There’s an interesting talk on the Edge site from Stephen Schneider. He’s a climate scientist and IPCC member. He’s talking about climate models and economic models and what happens when you put the two together. Worth looking at if you’re interested in the climate debate. But he does say something interesting about ‘influence’. He says that the challenge for climate scientists is to ‘get beyond their own rationality’ in order to influence the wider debate.
I think this is a challenge for everyone trying to influence anyone else. For two reasons. Firstly, it’s never our rationality that convinces others. It’s their rationality. It’s not enough for it to make sense to me, it has to make sense to them. Others can have a very different rational model. Our challenge is to understand their model.

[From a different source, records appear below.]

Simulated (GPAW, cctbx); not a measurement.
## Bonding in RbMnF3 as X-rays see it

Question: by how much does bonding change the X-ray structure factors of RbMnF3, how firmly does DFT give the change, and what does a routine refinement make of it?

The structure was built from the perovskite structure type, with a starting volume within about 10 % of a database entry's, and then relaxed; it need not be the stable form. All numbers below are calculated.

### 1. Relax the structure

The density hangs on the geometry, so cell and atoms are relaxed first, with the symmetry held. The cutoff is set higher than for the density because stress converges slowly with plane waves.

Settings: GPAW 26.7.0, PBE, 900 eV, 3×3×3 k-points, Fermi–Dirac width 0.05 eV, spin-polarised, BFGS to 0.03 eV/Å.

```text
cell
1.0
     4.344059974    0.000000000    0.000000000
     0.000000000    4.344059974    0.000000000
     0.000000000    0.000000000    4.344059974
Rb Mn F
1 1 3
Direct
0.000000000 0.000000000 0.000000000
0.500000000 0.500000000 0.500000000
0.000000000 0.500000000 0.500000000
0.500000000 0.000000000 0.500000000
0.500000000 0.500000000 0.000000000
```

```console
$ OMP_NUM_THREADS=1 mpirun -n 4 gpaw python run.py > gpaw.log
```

Secondly rationality itself can only go so far. Today there is always a counter rational argument. People get confused. At best, rationality can move people to ’should’. I should do something … but may not. Each of our lives are full of ’shoulds’. I should exercise more, I should think before I speak, I should spend more time on the important but not urgent, etc. Knowing ‘I should’ is different from ‘I will’. ‘I will’ is about action. What is the tipping point from ‘I should’ to ‘I will?
I believe that tipping point is emotion. Many senior leaders are adept at the rational, but poor at identifying, managing and articulating emotion in a deliberate way to achieve their rational outcome. Perhaps this is a reason why leadership is still a relatively scarce commodity. Maybe too much of the focus has been on rational understanding of leadership and not enough on the emotional side.